Forget a FTSE 100 tracker fund. Here’s how I’m investing my ISA money in 2020

Here’s how Edward Sheldon is aiming to outperform the FTSE 100 (INDEXFTSE: UKX) over the long run.

The content of this article was relevant at the time of publishing. Circumstances change continuously and caution should therefore be exercised when relying upon any content contained within this article.

When investing, your capital is at risk. The value of your investments can go down as well as up and you may get back less than you put in.

Read More

The content of this article is provided for information purposes only and is not intended to be, nor does it constitute, any form of personal advice. Investments in a currency other than sterling are exposed to currency exchange risk. Currency exchange rates are constantly changing, which may affect the value of the investment in sterling terms. You could lose money in sterling even if the stock price rises in the currency of origin. Stocks listed on overseas exchanges may be subject to additional dealing and exchange rate charges, and may have other tax implications, and may not provide the same, or any, regulatory protection as in the UK.

You’re reading a free article with opinions that may differ from The Motley Fool’s Premium Investing Services. Become a Motley Fool member today to get instant access to our top analyst recommendations, in-depth research, investing resources, and more. Learn More.

Regular readers will know that I’m not a big fan of FTSE 100 tracker funds. Given the index’s significant exposure to companies with low growth prospects, and its lack of exposure to smaller companies and the technology sector, I think there are much better ways to invest than simply buying a FTSE 100 index fund. 

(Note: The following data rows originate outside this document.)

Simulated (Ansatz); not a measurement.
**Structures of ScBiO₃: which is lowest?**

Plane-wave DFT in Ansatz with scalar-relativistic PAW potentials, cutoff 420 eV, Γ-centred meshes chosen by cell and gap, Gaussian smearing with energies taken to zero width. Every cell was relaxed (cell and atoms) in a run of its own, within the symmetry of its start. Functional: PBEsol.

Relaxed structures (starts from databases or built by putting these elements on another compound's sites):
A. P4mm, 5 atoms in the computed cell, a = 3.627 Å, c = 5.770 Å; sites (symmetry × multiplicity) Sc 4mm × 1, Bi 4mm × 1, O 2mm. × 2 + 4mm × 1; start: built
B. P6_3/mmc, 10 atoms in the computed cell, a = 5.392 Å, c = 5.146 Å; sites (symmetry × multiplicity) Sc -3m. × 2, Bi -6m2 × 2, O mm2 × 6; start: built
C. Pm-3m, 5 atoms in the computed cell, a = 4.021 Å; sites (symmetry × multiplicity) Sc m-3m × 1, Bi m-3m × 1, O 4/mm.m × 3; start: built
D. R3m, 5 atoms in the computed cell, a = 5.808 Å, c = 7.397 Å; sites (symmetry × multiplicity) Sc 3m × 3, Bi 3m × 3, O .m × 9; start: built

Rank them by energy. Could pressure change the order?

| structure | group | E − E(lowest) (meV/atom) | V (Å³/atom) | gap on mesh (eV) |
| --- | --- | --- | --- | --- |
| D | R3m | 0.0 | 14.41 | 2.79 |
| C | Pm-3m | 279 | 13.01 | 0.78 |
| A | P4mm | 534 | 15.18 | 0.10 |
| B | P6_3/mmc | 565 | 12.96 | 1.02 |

Want to know how I’m investing my ISA money in 2020? Here’s a look at my investment strategy.

Dividend stocks for passive income

Around 60% of my ISA money is invested in roughly 20 dividend stocks (mainly from the FTSE 100 but also from the FTSE 250). The aim of this part of my portfolio is to build up an ever-increasing tax-free passive income stream that I should be able to eventually retire on, while also providing an element of portfolio stability.

My focus here is on high-quality businesses that are likely to enjoy tailwinds from long-term trends (such as the rise of wealth in the emerging markets) and have the potential to outperform the FTSE 100 over the long run. The companies I have invested in generally sport a healthy yield, a decent dividend growth track record, solid revenue growth, a high level of profitability (return on equity), and a strong balance sheet.

Top holdings in this part of my portfolio currently include the likes of Diageo, Unilever, Prudential, DS Smith and Legal & General.

Growth stocks for capital gains

The remaining 40% of my ISA capital is focused on growth stocks. Here, the aim is to generate capital gains, which can be reinvested into the dividend section of my portfolio over time, generating more dividends. 

I invest in growth stocks in a few different ways. Firstly, I own a mini-portfolio of around 10-15 UK growth stocks which I believe have strong long-term growth prospects. These range from FTSE 100 companies down to micro-cap companies. When picking stocks for this part of my portfolio, I look for strong revenue and earnings growth, a high return on equity, and a solid balance sheet.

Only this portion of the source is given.